[PATCH] sched/eevdf: Fix se->slice being set to U64

All of lore.kernel.org
 help / color / mirror / Atom feed

* [PATCH] sched/eevdf: Fix se->slice being set to U64_MAX and resulting crash
@ 2025-04-25  8:51 Omar Sandoval
  2025-04-25 10:32 ` Peter Zijlstra
                   ` (2 more replies)
  0 siblings, 3 replies; 4+ messages in thread
From: Omar Sandoval @ 2025-04-25  8:51 UTC (permalink / raw)
  To: Ingo Molnar, Peter Zijlstra, Vincent Guittot
  Cc: Dietmar Eggemann, Steven Rostedt, linux-kernel, Rik van Riel,
	Chris Mason, kernel-team, Pat Cody, Breno Leitao

From: Omar Sandoval <osandov@fb.com>

There is a code path in dequeue_entities() that can set the slice of a
sched_entity to U64_MAX, which sometimes results in a crash.
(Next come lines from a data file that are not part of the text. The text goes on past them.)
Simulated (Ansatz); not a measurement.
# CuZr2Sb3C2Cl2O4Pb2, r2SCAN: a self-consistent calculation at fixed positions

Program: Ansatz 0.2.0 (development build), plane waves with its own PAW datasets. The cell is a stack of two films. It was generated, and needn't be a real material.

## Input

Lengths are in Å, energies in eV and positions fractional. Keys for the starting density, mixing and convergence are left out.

The offending case is when dequeue_entities() is called to dequeue a
delayed group entity, and then the entity's parent's dequeue is delayed.
In that case:

1. In the if (entity_is_task(se)) else block at the beginning of
   dequeue_entities(), slice is set to
   cfs_rq_min_slice(group_cfs_rq(se)). If the entity was delayed, then
   it has no queued tasks, so cfs_rq_min_slice() returns U64_MAX.
2. The first for_each_sched_entity() loop dequeues the entity.
3. If the entity was its parent's only child, then the next iteration
   tries to dequeue the parent.
4. If the parent's dequeue needs to be delayed, then it breaks from the
   first for_each_sched_entity() loop _without updating slice_.
5. The second for_each_sched_entity() loop sets the parent's ->slice to
   the saved slice, which is still U64_MAX.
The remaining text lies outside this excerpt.